Reduce Co2 emissions by 86% by 2030, thanks to digitalization reduce the average goods port storage time; redefine the strategic position of the port in Europe.
The port of Oslo’s own road map has already been drawn up for some time now. The Norwegian capital, which will host the annual edition of the European Ports Conference on 28th May, has, for years, been at the top of the list of the top 15 maritime capitals drawn up annually by Menon Economics, and you can bet it will take full advantage of the international showcase of Espo 2020to relaunch itself internationally.

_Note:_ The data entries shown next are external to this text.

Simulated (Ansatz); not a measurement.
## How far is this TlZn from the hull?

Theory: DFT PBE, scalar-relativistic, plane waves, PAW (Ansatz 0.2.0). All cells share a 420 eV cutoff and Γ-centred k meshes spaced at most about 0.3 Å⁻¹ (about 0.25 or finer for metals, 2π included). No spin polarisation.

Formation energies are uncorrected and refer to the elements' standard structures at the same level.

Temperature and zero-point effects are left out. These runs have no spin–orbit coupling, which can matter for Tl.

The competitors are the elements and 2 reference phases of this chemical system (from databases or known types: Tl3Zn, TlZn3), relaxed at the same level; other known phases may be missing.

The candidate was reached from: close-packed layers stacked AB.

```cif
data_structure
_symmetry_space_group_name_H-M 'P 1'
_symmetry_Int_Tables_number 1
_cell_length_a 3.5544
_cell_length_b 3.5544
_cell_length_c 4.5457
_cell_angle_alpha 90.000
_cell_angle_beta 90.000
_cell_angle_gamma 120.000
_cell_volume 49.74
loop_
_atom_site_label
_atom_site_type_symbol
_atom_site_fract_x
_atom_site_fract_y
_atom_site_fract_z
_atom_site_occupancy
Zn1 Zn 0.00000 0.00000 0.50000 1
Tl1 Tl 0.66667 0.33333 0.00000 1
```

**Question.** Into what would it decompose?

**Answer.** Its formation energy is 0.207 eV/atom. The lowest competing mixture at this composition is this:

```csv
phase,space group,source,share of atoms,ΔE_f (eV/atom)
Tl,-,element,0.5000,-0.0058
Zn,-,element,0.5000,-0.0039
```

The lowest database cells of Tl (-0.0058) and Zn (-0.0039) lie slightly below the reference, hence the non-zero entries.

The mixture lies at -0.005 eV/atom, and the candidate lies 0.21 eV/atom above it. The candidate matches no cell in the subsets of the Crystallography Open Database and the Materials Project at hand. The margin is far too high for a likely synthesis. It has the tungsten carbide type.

“We are honored to be able to host the next European ports conference. It is the first time, moreover, that such an event is hosted in Norway,” says the Oslo Port CEO, Ingvar M. Mathisen, who adds: “For our port the Espo Conference will be an important opportunity to raise awareness of the public opinon on the value of our area.”
The beautiful and uncontaminated Norway, so close, yet at the same time so far from Europe, is a green, technological country that, although not part of the EU, has opened its borders to the free movement of goods, people and capital, being an active member of both the European Free Trade Area (Efta) and the European Economic Area (Eea): “We are a small nation – says Mathisen -, the population lives mainly near the coastline and depends largely on the maritime economy. With Europe we share a common objective, which is to ensure an adequate modernization of infrastructure and logistics, so as to guarantee fast, efficient and economic transportation between countries. However, we would like to see a greater commitment from the EU for the development of our coastal areas.”
And, speaking of development. For the Norwegian port’s leading figure, it is clear that whatever maritime policy Brussels intends to adopt, it must respect the principle of environmental sustainability: “We have no doubts. In order to ensure a future for our land, we must drastically reduce global warming. That is why the city of Oslo has planned to implement a plan to reduce CO2 emissions by 36% by 2020 and 95% by 2030. This is an important commitment, with targets far more ambitious than those set at national level.”
The Norwegian State has, in fact, set itself the objective of aiming for a 40% reduction in greenhouse gas emissions by 2030. The port also wants to do its part: “In 11 years we would like to have reduced emissions by 86%.”
Mathisen is convinced that this is an achievable goal. The port of Olso seems to have taken up the appeal of environmentalists, focusing mainly on electric mobility. The Scandinavian capital, which, in 2018, set the world record for electric cars in circulation, believes very much in e-shipping and has started a plan to build a fleet of battery-powered ships: “Two years ago, Oslo City Council decided to electrify the three ferries that today serve as a shuttle between the center of the capital and the nearby peninsula of Nesodden.”
The great thing about these ferries is that they are already considered environmentally friendly today. They entered service in 2016 and are all equipped with Liquefied Natural Gas engines: “With us, LNG is already a thing of the past. The first of these three ships is already in the pipeline: its Liquefied Natural Gas engines will be removed and replaced with electric ones. Each of these ferries will have a 1018 KW/h battery pack that can be recharged in just 8 minutes every time they berth in Oslo.”
Digitization is also part of the green revolution: “We have recently set a digital agenda: we want to fully modernize and digitize port operations and adopt new technologies.”
The Norwegian port of call is now the leader of an important national project called “Digital interaction between port, vessel, agent and shipping company” which has, as its ultimate goal, optimizing the multimodal handling of goods and increasing the port’s competitiveness: “We want to reduce between 50% and 80% the time that ports, ships, shipping companies and shipping agents use in their interactions. Our mantra is one: digitize everything that can be digitized.”